I prefer to measure the usefulness of a model by how it performs in data which it hasn't previously seen, rather that attempting to see how well it describes outcomes that have been used in the construction of the model.
Over fitting of inputs that are unique to the training set may give the illusion of usefulness, but subsequently the model may perform poorly when applied to new observations and while description is a handy attribute for a model, prediction is arguably much more useful.
We'll need a model to play with.
So I've constructed the simplest of exp goals models using just x, y co-ordinates and shot type, foot or header and I've also restricted attempts to chances from open play. The dependent variable is whether or not a goal was scored.
We have three independent variables, x, y and type, from which we can produce a prediction for the probability that a particular attempt will result in a goal.
The training data uses Premier League attempts from one season and the regression is then let loose on four months worth of data from the following season.
Initially the model seems promising. 369 open play goals were scored in the new batch of 4,000+ shots and the cumulative expected goals for all attempts using the regression from the previous season when applied to the shot type and position of these attempts predicted that 368 goals would be scored.
Splitting the data into ten equal batches of shots, ranging from the attempts that were predicted to have the lowest chance of resulting in a goal up to the highest gives an equally comforting plot.
The relationship between the cumulative expected number of goals in each bin and the reality on the pitch is strong.
Everything looks fine, big R^2, near perfect agreement with expected and actual totals. So we have a great model?
However, if we look at the individual bins, it's not quite as clear cut.
The third least likely goal laden bin by our model's estimates had around 400 attempts and around 12 predicted goals, compared to the 20 that were actually scored. The sixth bin had 26 expected and 21 actual.
Nothing too alarming perhaps. We shouldn't expect prediction to perfectly match reality, but when there is divergence we should see if it is extreme enough to suggest that the groups are substantially different or simply the product of chance.
To test this I took the expected and actual figures for goals and none goals for all ten groups comprising of 401 attempts per bin and saw if the differences were statistically significant or just down to chance.
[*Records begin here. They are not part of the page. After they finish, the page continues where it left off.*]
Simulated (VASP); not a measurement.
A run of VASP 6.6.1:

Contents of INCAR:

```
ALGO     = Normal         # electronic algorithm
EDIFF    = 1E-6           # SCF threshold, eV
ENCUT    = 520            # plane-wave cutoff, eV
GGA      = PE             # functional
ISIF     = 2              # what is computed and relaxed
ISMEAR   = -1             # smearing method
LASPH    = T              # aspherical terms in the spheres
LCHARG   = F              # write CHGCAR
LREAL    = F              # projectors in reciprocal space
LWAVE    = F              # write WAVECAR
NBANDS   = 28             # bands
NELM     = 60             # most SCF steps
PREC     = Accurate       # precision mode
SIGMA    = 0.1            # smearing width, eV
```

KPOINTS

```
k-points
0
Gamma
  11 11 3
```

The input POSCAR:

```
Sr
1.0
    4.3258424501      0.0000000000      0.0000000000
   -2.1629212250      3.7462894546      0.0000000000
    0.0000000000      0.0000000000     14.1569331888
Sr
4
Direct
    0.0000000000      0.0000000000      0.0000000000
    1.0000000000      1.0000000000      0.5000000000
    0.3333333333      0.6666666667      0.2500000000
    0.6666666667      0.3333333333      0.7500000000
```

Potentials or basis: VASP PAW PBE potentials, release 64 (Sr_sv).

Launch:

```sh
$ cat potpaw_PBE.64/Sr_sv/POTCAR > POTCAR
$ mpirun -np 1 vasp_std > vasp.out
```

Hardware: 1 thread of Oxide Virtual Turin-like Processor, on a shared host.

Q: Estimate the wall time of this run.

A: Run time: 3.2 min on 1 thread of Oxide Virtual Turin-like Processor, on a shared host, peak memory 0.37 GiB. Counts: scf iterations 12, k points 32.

Unfortunately for this model there was only a 2% chance that the range of discrepancies between the actual numbers of goals and non goals and the predicted numbers in each of the ten bins from the model had arisen by chance.
Bottom line, the model was probably a poor fit when used for future data despite it ticking a few initial boxes.
Next, I divided the data into shots and headers and ran a regression on the training set to produce two separate models. One for shots that simply used x, y co-ordinates as the independent variables and similarly for headers.
Both of these new models passed the first two tests by predicting goal totals in the out of sample data that agreed very well with the actual number of goals scored and plotted well when binned into steadily rising scoring probabilities.
However, unlike the composite model that used shot type as an independent variable, both of these models produces binned expected and actual differences that could, statistically be attributed to just chance.
The model for headers particularly had differences between the model's prediction and reality that was highly likely to have been simply down to random chance rather than a poorly fitting model.
There are problems with this approach, not least sample size, but it may be an additional check when exp gls models are released on new data.